Dplyr: Filter on multiple columns without implicitly naming them

Created on 2 Feb 2015 · 6Comments · Source: tidyverse/dplyr

I wonder if there is a possibility to add _each to filter() in order to filter on multiple columns without implicitly naming them (this comes in handy for initial validations on dataframes):

df <- data.frame(replicate(5,sample(1:10,10,rep=TRUE)))

Instead of using:

df %>% filter(X1 >= 2, X2 >= 2, X3 >= 2, X4 >= 2, X5 >= 2)

df %>% filter(!rowSums(. < 2))

We could use something like: filter_each(funs(. >= 2))

This would be even more convenient in a situation in which we would like to apply a filter on all columns but one and mimic and hypothetical: filter_each(funs(. >= 2), -X5)

Right now the best altervative we've found on SO is:

df %>% slice(which(!rowSums(select(., -matches('X5')) < 2L)))

df %>% filter(!rowSums(.[, !colnames(.) %in% 'X5', drop = FALSE] < 2))

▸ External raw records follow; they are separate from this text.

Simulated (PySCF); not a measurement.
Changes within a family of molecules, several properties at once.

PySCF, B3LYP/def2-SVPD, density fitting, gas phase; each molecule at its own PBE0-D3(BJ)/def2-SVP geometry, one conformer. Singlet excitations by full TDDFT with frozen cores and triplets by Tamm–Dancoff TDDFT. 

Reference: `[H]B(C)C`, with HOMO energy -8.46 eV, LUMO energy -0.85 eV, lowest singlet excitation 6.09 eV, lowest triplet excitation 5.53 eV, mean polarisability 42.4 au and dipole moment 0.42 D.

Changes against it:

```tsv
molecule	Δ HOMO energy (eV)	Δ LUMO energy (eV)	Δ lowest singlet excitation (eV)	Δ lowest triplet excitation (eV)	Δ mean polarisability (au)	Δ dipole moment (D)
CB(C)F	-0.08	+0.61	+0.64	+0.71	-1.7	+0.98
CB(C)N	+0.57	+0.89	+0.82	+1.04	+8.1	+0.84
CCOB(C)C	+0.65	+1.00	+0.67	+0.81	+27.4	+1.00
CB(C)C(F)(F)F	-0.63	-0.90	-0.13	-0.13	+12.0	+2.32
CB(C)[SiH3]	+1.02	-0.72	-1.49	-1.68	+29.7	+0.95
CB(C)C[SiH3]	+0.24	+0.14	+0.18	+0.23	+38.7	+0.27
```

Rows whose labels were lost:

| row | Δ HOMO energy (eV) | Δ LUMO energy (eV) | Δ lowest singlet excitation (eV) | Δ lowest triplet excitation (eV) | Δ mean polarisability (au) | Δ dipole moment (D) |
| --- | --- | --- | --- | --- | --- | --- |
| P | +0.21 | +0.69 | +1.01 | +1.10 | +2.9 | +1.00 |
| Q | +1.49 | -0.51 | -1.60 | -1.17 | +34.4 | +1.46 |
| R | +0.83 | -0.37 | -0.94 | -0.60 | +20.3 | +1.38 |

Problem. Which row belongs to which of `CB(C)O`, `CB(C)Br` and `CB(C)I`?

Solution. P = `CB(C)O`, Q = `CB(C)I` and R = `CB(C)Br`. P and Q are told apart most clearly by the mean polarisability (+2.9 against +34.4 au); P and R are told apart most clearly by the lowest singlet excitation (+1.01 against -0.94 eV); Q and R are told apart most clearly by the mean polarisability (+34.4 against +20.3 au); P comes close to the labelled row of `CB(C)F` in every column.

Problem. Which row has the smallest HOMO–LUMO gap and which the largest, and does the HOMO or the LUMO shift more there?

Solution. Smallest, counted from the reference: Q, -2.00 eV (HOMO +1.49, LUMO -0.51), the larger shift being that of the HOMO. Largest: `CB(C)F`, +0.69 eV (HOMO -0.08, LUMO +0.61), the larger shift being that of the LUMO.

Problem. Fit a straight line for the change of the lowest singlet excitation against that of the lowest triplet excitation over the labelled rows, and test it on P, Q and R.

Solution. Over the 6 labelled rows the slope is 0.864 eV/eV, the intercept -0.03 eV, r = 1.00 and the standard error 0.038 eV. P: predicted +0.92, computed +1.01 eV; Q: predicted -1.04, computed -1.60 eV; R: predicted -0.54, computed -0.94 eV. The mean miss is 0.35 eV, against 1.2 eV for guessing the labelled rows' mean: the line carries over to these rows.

http://stackoverflow.com/questions/28183653/filter-each-column-of-a-data-frame-based-on-a-specific-value

Source

voxnonecho

Most helpful comment

There is filter_at(), filter_if() and filter_all() in the dev version.

lionel- on 11 Apr 2017

👍3

All 6 comments

Can you please provide a realistic example of when you'd use this?

hadley on 4 Feb 2015

Lets say I want to filter out the value with the largest difference between it and the column mean, for all columns but X5:

df %>% filter(!X1 == outlier(X5), !X2 == outlier(X2), !X3 == outlier(X3), !X4 == outlier(X4))

I would do something like:

df %>% filter_each(funs(!. == outlier(.)), -X5)

voxnonecho on 4 Feb 2015

This seems sufficiently esoteric that I don't think it needs to be built into dplyr.

hadley on 19 May 2015

Actually, "filter_each()" function satisfying the above task would be very helpful.
I deal with huge annotation files (Matrix or df) with several columns.And I need to filter the df with "AND" operations on multiple columns.

I would appreciate if you can re-consider to implement this. It will make life easier.

sentisci on 5 Oct 2016

It would be handy if there was a shorthand in dplyr for filtering several columns with the same criteria.

I have a data frame with about 26,000 rows of employee data. Here is an example of a filter that I often perform on the data frame:

Filter to rows where employees are at level 3A (RESPLEVEL), in the specified institutions who have oversight of any of the specified cost centres (ccentre).
Some employees can have up to 6 cost centres assigned to them and these are stored in the fields CCENTRE1, CCENTRE2, CCENTRE3, CCENTRE4, CCENTRE5, CCENTRE6.
dat is a wide data frame with many other columns.

universities <- c(1:100, 110:120) ccentres <- c(“133”, “133a”, “133b”, “133c”, “133d”, “130”, “135”) datfiltered <- dat %>% filter( RESPLEVEL == “3A”, INSTITUTIONID %in% universities, CCENTRE1 %in% ccentres | CCENTRE2 %in% ccentres | CCENTRE3 %in% ccentres | CCENTRE4 %in% ccentres | CCENTRE5 %in% ccentres | CCENTRE6 %in% ccentres )